Seating 160, the cinema is a resource for our student, staff and community partners. We run a range of activities including the SCCI Cinema Club, student, staff and community-led programming, mini-festivals and partnerships with cultural organizations such as Sadler’s Wells. The UCL East Community Cinema is also a space where our creative community can show and share their own work. All our screenings are free and open to the public.
UCL East Community Cinema programme
Bringing thought-provoking filmmaking to the big screen in East London, the UCL East Community Cinema programme is a series of free film screenings on Wednesday evenings with films that have been specially selected by our students, academics and community partners to inspire, engage and entertain.
Term 3 films
See what's coming up May - June 2026
We're showing a great selections of films at the UCL East Community Cinema this term, from groundbreaking documentaries to student short films.
Past screenings
40 Acres (+ Q&A)
Selected by the New Black Film Collective, a thriller set in a post-apocalyptic world of food scarcity, where a Black Canadian farm family defends their homestead from cannibals after their crops.
Nitrate Kisses
Selected by Spectra, Queer Non-Fiction film club based at UCL East. Barbara Hammer’s first feature-length documentary emerges as both love letter and excavation. A pioneer of queer experimental cinema, Hammer threads together the sensual and the political, layering tender portraits of lesbian and gay couples with fragments of our forbidden archives.
The Body and Moving Image (+Q&A)
The selected films centre on the presence and agency of the body in moving image. The films were selected by Gitta Wigro, an arts professional with over 20 years’ experience, specialising in dance film and dance, and Ali Baybutt, a movement artist, educator, and researcher who currently leads performance modules on the Creative Arts and Humanities BA.
Solaris - 35mm screening
A psychologist is sent to a station orbiting a distant planet in order to discover what has caused the crew to go insane. A true sci-fi classic! Selected by Victor Buchli (Professor of Material Culture within the Material Culture Group at UCL).
Queerkamp (+Director Q&A)
Sensitive and deeply observational, Queerkamp offers an intimate glimpse into the world of a queer youth summer camp, where young people spend a week among peers who share similar experiences and questions of identity.
Soundtrack to a Coup d’État (+ Director Q&A)

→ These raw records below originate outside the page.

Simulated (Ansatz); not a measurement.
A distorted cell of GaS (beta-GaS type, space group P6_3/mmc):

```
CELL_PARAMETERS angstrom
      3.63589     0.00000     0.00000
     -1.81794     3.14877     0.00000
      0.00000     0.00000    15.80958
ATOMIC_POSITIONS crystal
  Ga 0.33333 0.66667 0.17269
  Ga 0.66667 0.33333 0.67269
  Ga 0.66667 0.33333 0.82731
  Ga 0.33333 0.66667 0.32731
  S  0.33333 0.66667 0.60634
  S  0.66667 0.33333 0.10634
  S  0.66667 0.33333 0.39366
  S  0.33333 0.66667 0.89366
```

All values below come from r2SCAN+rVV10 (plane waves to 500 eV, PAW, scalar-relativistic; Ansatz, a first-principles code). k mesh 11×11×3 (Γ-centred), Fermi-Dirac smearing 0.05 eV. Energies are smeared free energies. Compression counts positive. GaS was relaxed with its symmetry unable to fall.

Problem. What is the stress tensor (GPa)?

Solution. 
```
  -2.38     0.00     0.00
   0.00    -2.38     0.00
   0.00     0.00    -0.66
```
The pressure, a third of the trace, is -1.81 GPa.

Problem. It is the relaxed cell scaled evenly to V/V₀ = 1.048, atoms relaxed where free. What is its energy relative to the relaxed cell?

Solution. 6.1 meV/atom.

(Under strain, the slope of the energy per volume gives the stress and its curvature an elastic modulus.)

Jazz and decolonization are entwined in this historical rollercoaster that rewrites the Cold War episode that led musicians Abbey Lincoln and Max Roach to crash the UN Security Council in protest against the assassination of Congolese leader Patrice Lumumba. Selected by David Wood (UKRI Research Fellow Centre for Multidisciplinary and Intercultural Inquiry, School of European Languages, Culture and Society).
Desert Hearts
Celebrating its 40th anniversary this year, Donna Deitch’s tender, ground-breaking directorial debut is a landmark of queer cinema and a triumph of independent filmmaking. Selected by Hope Bhargava (student Creative Arts and Humanities BA).
Son of the Soil
Chosen by The New Black Film Collective, Nigerian soldier Zion returns home haunted by the past and determined to avenge his sister’s death.
New Wave Black Cinema (+Q&A)
This programme brings together a selection of short films that explore the raw and complex spectrum of human emotion.
Archived: A Reimagining
BA Creative Arts & Humanities’ second-year students from Moving Image Practice II present a series of short films inspired by UCL Special Collections’ archival and rare printed materials.
The Librarians
Kim A. Snyder’s urgent film shows how librarians in the US have become unexpected freedom fighters – battling censorship and political extremism to defend the right to read.
Love & Rage: Munroe Bergdorf
Selected by The New Black Film Collective for LGBTQ+ History month, ‘Love & Rage’ is an intimate portrait of trailblazer Munroe Bergdorf—author, model, and trans activist.
Coming to You
Gyuri Byun’s groundbreaking Korean documentary centres on two mother Nabi and Vivian’s whose lives were upended when their respective children came out to them — Nabi’s child Hankyeol as trans, and Vivian’s child Yejoon as gay. Overcoming their initial reservations, the two mothers undergo a profound transformation and join PFLAG (Parents, Families and Allies of LGBTAIQ+ People in Korea) to become committed advocates for queer rights.
Magazine Dreams +Q&A
In collaboration with Newham Community Cinema and The New Black Film Collective, join us for a free screening of Magazine Dreams. A man looks after his ailing grandfather while trying to make it in the world of professional bodybuilding.
The films of Pratibha Parmar + Q&A
Spectra, Queer Non-Fiction Films presents a programme of films by filmmaker and activist Pratibha Parmar.